Publishers who 'accept' these as submissions, are often mistaken in thinking that we designers jump straight from sketch to finished written pattern with no stages in between, and so when we complain that deadlines don't give us enough time to complete, a publisher actually fuses the 'design' and the 'make' of a project, they only pay once a combined fee for both and so assume that the 'idea' is finished. A publisher will often say "I know someone who can knit it up in time, just hand over the pattern to them and they'll do it"

I want to say Whoaaaaa! Hold your horses there publisher, I made a series of sketches/drawings for a submission idea only....I do not have fully finished garments and written patterns in a range of sizes with instructions for someone to knit up magically appearing on paper as a 'pattern' yet!!"

This is the danger of sketching or even talking to people about a 'design idea', they think the 'idea' is what we designers are credited with, and that the idea is fully developed as a pattern and ready to go the moment the publisher says "Yay" or "Nay" to it. Are they mad....? Yes, generally they are, they only understand a finished object and a printed pattern not the stages that need to be worked to get there.

Ruth is so right to make her piece, to go way beyond swatching to have something developed.
My sadness is that I do not work fast enough, so I have the idea then get pressurised to write up a pattern without having even knitted anything. This takes out firstly the fun, and also the huge relief of being able to iron out problems as I go. It limits me, because I can only write down instructions I know to be safe, when perhaps I might have tried a new technique to see if it worked in those materials, but too risky to hand over to a 'knitter'. My happiness though, is that with my drawings, I can make a multitude of them and distribute them, and get work without wasting my time in making them all to have 90% of them rejected. As I keep saying, I submitted 13 ideas to the anticraft for their book, only 3 of which were made, and if I had made say only a couple of those ideas and submitted as FO's the chances are they might have been OK in their own right but not actually have fitted in with their stories. However, publishers should realise that my drawing is a mere wisp of an idea, hinting to them in their own language, and is in no way a finished and fully formed piece with which to run.

Also, if I finish a piece independently of any brief, and am totally happy with all my design choices, and then it gets accepted for publication, I know it is all mine and somebody approved of my ideas. If I submit an outline of an idea, to a specific brief, and then the publisher makes all the choices with regard to style, yarn, and shades and actual design of the piece, then somehow it knocks the excitement out of me, and I don't always agree with their choices but have to go with them anyway.

Often I have found that a choice someone made for me, was actually the wrong thing to do and I end up wishing I had chosen all the elements myself including the making of the project, and that is the only way designers can keep artistic control and quality in check.

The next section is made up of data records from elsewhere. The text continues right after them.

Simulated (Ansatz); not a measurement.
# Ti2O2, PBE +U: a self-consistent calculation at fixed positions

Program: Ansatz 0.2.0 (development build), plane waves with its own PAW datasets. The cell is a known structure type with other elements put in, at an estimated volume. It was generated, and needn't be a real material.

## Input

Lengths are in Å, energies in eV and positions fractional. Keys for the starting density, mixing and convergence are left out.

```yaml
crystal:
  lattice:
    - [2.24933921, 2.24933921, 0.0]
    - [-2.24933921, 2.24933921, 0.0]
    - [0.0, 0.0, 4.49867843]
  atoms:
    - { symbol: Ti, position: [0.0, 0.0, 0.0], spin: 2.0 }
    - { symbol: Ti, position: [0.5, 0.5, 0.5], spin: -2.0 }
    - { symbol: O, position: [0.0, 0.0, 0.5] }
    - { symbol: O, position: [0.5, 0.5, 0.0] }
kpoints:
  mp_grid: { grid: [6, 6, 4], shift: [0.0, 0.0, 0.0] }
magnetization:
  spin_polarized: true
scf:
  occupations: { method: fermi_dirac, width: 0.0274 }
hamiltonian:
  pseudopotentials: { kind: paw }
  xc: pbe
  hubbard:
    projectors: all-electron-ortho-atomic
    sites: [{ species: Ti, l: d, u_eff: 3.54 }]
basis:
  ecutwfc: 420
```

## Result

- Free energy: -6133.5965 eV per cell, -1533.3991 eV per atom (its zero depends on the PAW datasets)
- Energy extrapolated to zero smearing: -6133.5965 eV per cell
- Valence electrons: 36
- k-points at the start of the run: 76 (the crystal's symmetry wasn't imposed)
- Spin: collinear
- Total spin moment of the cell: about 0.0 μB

Other times, I just change my mind, or find that a particular shade I had envisaged just doesn't exist and cannot be bought even as a custom dye, but a promise to a publisher for that shade can make them feel another would be inferior when in reality, if I presented them with a finished object of my own choice they might be just as happy anyway.

In conclusion, a drawing can be liberating in not being constrained by the materials in front of us and in striving to make the project we promised, we can stretch ourselves and that is a good thing.

However, in some circumstances, it can limit us to the 'promise' we made to make something look exactly the way we have drawn and it doesn't give us room to improve or go off in a better direction on the actual make.